DR Congo: Ruling coalition wins legislative majority

The Democratic Republic of the Congo’s electoral commission (CENI) announced early Saturday that the ruling coalition of outgoing President Joseph Kabila (pictured above) had won at least 290 seats in the country’s 500-member national assembly.

The coalition’s majority may increase as elections were delayed until March in several regions due to an Ebola outbreak and militia violence. There remain 15 parliamentary seats up for grabs.

The national assembly result comes despite the victory of opposition leader Felix Tshisekedi in DRC’s presidential vote on the same day. The result may complicate Tshisekedi’s efforts to break away from the country’s Kabila era.

Kabila, 47, is to step down in the coming days after leading the mineral-rich country for 18 years. The transition to Tshisekedi, who won 38 percent of the vote according to CENI, will mark the DRC’s first democratic transfer of power in 59 years of independence.

Under the nation’s constitution, the parliamentary majority has significant powers and the president must appoint a prime minister from its ranks. The prime minister must, in turn, countersign presidential orders appointing or dismissing judges as well as heads of military and of state-owned enterprises.

Runner-up challenge

Martin Fayulu, who CENI declared the runner-up in the presidential election with 34 percent of the vote, said on Saturday that he will challenge this month’s election result.

In a tweet on Saturday, Fayulu said the election results “were invented out of whole cloth. I demand a hand recount of all votes for the three elections (presidential, national legislative and provincial).”

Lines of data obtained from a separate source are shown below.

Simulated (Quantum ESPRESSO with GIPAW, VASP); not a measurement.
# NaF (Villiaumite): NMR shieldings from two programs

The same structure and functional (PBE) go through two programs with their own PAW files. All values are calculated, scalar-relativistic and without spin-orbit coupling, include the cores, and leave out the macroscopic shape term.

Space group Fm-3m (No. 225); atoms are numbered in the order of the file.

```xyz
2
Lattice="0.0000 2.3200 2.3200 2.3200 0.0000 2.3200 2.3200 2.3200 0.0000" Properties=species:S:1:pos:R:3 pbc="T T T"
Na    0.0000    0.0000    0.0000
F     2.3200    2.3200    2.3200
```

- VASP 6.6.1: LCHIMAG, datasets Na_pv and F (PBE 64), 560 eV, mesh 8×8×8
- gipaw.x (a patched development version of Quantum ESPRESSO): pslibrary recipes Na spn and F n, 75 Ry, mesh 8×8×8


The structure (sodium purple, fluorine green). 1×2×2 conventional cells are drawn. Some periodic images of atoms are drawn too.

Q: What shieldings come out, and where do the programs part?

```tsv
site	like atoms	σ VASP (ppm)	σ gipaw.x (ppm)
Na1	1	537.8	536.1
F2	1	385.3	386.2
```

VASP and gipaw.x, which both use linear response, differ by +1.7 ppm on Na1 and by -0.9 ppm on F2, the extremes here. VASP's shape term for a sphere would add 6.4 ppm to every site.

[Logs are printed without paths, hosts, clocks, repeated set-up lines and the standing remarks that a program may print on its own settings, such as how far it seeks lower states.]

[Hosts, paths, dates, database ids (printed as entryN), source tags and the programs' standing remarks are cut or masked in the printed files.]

He accused Tshisekedi of a backroom deal with Kabila after the president’s hand-picked candidate, Emmanuel Ramazani Shadary, finished a distant third with 24 percent of the vote.

Fayulu’s opposition coalition on Friday said that he won 61 percent of the vote, citing figures compiled by the Catholic Church’s 40,000 election observers stationed across the country. The church, a rare institution that the Congolese find trustworthy, has called on the CENI to release detailed voting results.

Lawyers representing Fayulu were on their way to Congo’s highest court on Saturday to contest the election. Meanwhile, 50 Republican Guard soldiers and police officers surrounded the opposition candidate’s residence in Kinshasa.